Mountain Africa: prehistoric peoples and palaeoenvironments
Brian A. Stewart  1, *@  , Emmanuel Ndiema  2  , Rosalia Gallotti  3  
1 : University of Michigan, Ann Arbor, USA
2 : National Museums of Kenya, Nairobi, Kenya
3 : Université Paul-Valéry Montpellier 3,
CNRS, Montpellier, France
* : Corresponding author

Africa of the popular western imaginary conjures images of low-lying rainforests, rolling savannas and desert plains. Yet, nearly half of the continent has slopes of at least 8%, while a fifth sits higher than 1000 m. The interior African Plateau comprises much of this elevated land, with the highest altitudes (~3000-5000 m a.s.l.) occurring around its periphery. Here, intense volcanism and erosion has generated soaring mountain systems, deep rifts and spectacular escarpments, though prominent massifs and inselbergs also dot the continent's interior (especially desert) landscapes. The broad geographic distribution of Africa's mountain regions – spanning the continent's full 70° of latitude, numerous geological substrates and multiple rainfall zones – makes them extremely diverse. Nevertheless, all are essentially biogeographical islands of heterogenous, cool-adapted habitats relative to the warmer lowlands that surround them. As with mountain systems the world over, their ecological structure and contrasts with adjacent lowlands presented African foragers and food-producers with both distinctive resource opportunities and adaptive challenges. But Africa's unparalleled time-depth and diversity of human evolutionary events, including our own speciation, also offers a window into the changing human relationship with mountain environments that is unique.
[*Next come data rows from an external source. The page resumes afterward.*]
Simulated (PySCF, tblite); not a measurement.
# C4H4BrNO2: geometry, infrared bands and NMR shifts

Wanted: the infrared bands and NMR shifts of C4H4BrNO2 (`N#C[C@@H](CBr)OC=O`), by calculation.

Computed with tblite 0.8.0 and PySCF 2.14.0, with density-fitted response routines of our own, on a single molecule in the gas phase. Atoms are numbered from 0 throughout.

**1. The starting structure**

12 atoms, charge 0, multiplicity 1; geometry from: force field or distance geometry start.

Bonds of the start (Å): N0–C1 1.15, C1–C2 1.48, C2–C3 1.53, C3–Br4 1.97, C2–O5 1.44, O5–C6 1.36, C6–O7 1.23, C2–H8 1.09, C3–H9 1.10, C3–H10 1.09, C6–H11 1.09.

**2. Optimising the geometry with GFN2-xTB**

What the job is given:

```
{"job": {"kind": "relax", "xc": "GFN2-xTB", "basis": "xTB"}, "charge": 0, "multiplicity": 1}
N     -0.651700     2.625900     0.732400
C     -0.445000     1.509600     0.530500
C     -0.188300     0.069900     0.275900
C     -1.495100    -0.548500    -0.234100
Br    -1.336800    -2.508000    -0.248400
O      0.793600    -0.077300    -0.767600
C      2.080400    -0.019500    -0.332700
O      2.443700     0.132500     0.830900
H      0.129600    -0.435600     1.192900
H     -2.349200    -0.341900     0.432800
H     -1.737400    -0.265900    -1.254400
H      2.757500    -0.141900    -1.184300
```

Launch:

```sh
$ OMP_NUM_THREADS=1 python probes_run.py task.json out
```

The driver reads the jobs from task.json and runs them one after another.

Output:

This session aims to explore emergent insights from accelerated archaeological and paleoenvironmental research in Africa's mountain regions, broadly defined. We seek contributions from continent's entire breadth and length, both sub-Saharan and North, and spanning its full prehistory, from the earliest Pleistocene to the late Holocene.
Themes of particular interest include (but are not limited to): (1) diachronic patterns and trends in human settlement of African mountain regions in evolutionary context; (2) responses and sensitivity of African mountain paleoenvironments and prehistoric peoples to climatic flux (3) specific cultural attributes of varying African mountain cultures in prehistory, including settlement dynamics, subsistence practices, technological or other adaptive innovations, and belief systems and associated ritual practices; (4) relationships between ancient societies inhabiting mountain adjacent lowland regions; and (5) trajectories of, or transitions to, subsistence intensification, food production, sedentism and sociopolitical complexity in Africa's mountain regions.